The ITU-T G.729 with Annex B fixed-rate speech coder provides toll quality at very low bandwidth. G.729 compresses narrowband linear speech signals at a sample rate of 8kHz to 8kbps, using Conjugate-Structure, Algebraic Code-Excited Linear Prediction (CS-ACELP). The encoder extracts the parameters of the CELP coding model from 10-msec frames.
Annex B implements optional silence-compression techniques to reduce the transmitted bit rate during the silent periods of speech. Discontinuous transmission systems (DTX) use Voice Activity Detection (VAD) and Comfort Noise Generation (CNG). The coder uses occasional Silence Insertion Descriptor (SID) frames during silence.
G.729 with Annex B encoder is widely used in applications that require robust quality, including videoconferencing, internet, multimedia communications, satellite communications, and store/forward.

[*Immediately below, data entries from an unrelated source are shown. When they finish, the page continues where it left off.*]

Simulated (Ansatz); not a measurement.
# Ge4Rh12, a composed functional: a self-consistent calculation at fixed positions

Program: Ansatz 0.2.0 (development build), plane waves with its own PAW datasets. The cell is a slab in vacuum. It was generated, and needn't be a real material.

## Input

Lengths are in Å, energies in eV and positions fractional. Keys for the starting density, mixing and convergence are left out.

The G.729 with Annex B has been extremely optimized by DSP Wizard to execute on a Win32 PC or any other multipurpose processor and yet remain bit-exact to the ITU-T standard. DSP Wizard’s G.729 with Annex B will execute nine times faster than the source code published by ITU. On a typical PC with a 3.0GHz processor, encoding and decoding a channel of speech requires only 6% of the processor’s CPU cycles. So a user should be able to process 16 independent channels of speech. This should be fast enough for most real-time applications.
DSP Wizard’s G.729 with Annex B implementation was designed for low resource requirements without sacrificing quality. The speed is extremely fast compared to the published standard, yet it is still bit-exact to the ITU-T standard test suite. Furthermore, the code should be portable to any machine that supports the C language.